“What’s the truth about John Tierney?” the ad’s narrator asks.
The campaign of Republican opponent Richard Tisei says it did not ask for help from the super PAC and had nothing do with the spot, even if it applauds the message. “I think it highlights one of the key issues of this campaign, which is integrity,” spokeswoman Jennifer Drogus said.
Most of the public’s attention this year is focused on the presidential race, where big-spending advocacy groups are lining up to drown swing states in political ads. But the biggest impact of all that money may come in down-ballot contests, particularly in House races, where even a few hundred thousand dollars can decide the outcome.
Those who appear to be most worried are Tierney and other Democrats, who are reeling from an onslaught of spending by conservative super PACs and nonprofit organizations aiding Republican candidates. The groups, which can collect unlimited checks from wealthy donors, have so much money that they can afford to target Democrats in blue states such as Massachusetts, California and Illinois who might have gone largely unchallenged in previous elections.
Major GOP allies have outspent independent pro-Democratic groups by more than 3 to 1 on broadcast advertising since June in congressional races, according to new data from the Wesleyan Media Project, which tracks political ads. The wave will only get larger in the weeks ahead, with groups such as Crossroads GPS planning to spend tens of millions of dollars in support of Republican congressional candidates.
The main fear among Democrats is a repeat of 2010, when newly formed conservative super PACs took advantage of legal changes to dominate the airwaves and help propel Republicans to a historic takeover of the House. Republicans are attempting to keep control of the House while gaining a majority in the Senate.
“It’s definitely a concern, of course,” said Andrew Stone of House Majority PAC, a pro-Democratic super PAC that plans to spend nearly $30 million on ads over the next two months. “That specter is out there of having overwhelming money from outside Republican groups, just like two years ago. . . . But we have been planning for this for a long time and will be involved in lots of districts nationwide.”
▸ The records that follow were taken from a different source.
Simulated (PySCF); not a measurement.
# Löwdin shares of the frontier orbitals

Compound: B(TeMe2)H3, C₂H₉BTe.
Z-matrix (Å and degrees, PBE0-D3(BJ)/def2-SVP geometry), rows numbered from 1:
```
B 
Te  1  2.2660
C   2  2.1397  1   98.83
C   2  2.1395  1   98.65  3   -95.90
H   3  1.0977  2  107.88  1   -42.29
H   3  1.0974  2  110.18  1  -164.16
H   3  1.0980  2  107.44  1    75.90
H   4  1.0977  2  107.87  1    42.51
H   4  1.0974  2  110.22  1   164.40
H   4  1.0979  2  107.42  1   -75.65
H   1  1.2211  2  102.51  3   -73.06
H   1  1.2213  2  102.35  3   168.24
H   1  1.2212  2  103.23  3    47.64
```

The biggest groups on the right include American Crossroads and its sister nonprofit group, Crossroads GPS, which together plan to spend up to $70 million on Senate races and $30 million on House races in the 2012 cycle. The U.S. Chamber of Commerce might also approach $100 million in ads supportive of Republicans, officials have said, while Americans for Prosperity, the Club for Growth and others spend millions of dollars more.